Prof. Dr. Konrad Rieck

Machine Learning Backdoors in Hardware

The Evil from Within

© Unsplsh
Already very small "triggers" in traffic signs could activate a potential backdoor in autonomous driving systems.

So-called backdoor attacks pose a serioues threat to machine learning, as they can compromise the integrity of security-critical AI systems, such as those used in autonomous driving or healthcare. A backdoor is a malicious manipulation of a learning model that enables an attacker to alter its behavior in specific scenarios without affecting normal operation. This malicious behavior is typically activated by a trigger, such as a pattern in images, a word in text, or a sound in audio data.

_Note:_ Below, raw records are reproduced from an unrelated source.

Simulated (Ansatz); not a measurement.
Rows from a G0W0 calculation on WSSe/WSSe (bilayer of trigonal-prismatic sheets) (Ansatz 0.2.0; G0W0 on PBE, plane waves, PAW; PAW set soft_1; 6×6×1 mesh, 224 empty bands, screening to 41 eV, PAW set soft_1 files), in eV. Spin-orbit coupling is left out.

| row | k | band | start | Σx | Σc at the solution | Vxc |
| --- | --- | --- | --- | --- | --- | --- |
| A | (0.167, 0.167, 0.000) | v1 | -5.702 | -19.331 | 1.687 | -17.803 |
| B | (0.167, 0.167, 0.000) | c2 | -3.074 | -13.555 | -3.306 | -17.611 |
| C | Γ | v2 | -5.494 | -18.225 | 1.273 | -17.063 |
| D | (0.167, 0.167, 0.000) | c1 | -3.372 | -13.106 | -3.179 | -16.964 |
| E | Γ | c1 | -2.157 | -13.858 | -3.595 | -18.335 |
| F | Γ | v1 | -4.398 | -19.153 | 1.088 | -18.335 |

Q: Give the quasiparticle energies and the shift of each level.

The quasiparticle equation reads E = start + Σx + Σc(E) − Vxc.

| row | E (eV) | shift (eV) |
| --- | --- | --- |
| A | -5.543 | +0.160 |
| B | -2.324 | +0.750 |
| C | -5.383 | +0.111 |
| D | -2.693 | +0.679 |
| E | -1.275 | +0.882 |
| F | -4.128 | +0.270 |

"Defenses against backdoors have been an active area of research in recent years. However, all of this work builds on the assumption that the hardware running the learning model can be trusted," explains Prof. Dr. Konrad Rieck, chair of the Machine Learning and Security group at BIFOLD/TU Berlin. Together with colleagues from the Max Planck Institute for Security and Privacy, his team published a paper challenging this assumption and introducing a novel backdoor that resides entirely within a hardware accelerator for machine learning. Their findings will be presented at the 40th Annual Computer Security Applications Conference (ACSAC) in Honolulu, Hawaii.

The core of the attack consists of secretly manipulating the learning model within the hardware chip during inference tasks, such as recognizing a traffic sign. From the outside, no changes to the learning model or its software are detectable, yet a trigger can still activate malicious behavior. "Conceiving this attack was a particular challenge. Firstly, we had to minimize the space required for the backdoor to fit into the hardware chip. Secondly, we developed a deployment mechanism so that the backdoor could be configured from outside the hardware" explains Prof. Rieck

The researchers demonstrated the practical feasibility of their attack by implanting a backdoor into the Xilinx Vitis AI DPU, a commercial machine-learning accelerator. They designed a minimal backdoor for a traffic-sign recognition system that manipulates just 30 model parameters (0.069%), yet reliably misleads recognition when a trigger is present in the input. The attack expands the hardware circuit of the accelerator by only 0.24% and induces no run-time overhead, making detection extremely challenging.

Given the complex and highly distributed manufacturing processes of modern hardware, this research highlights a new threat to machine learning that current security mechanisms cannot address. "Our attack illustrates that hardware must not be blindly trusted. We show that the integrity of AI systems can be undermined from within hardware components. We urge manufacturers and system integrators to pay close attention to this threat and call on the research community to develop countermeasures to prevent this new class of attacks,” concludes Prof. Rieck.

Publication:

Evil from Within: Machine Learning Backdoors Through Dormant Hardware Trojans.  Alexander Warnecke, Julian Speith, Jan-Niklas Möller, Konrad Rieck and Christof Paar.
Proc. of the 40th Annual Computer Security Applications Conference (ACSAC), 2024.

Update

On December 12, 2024, Prof. Rieck received the Distinguished Reviewers Award at the 40th Annual Computer Security Applications Conference (ACSAC). He was honored alongside five other researchers: Aurore Fass (CISPA), Filipo Sharevski (DePaul University), Pietro Frigo (Qualcomm), Eduard Marin (Telefonica Research), and Srdjan Matic (IMDEA Software Institute).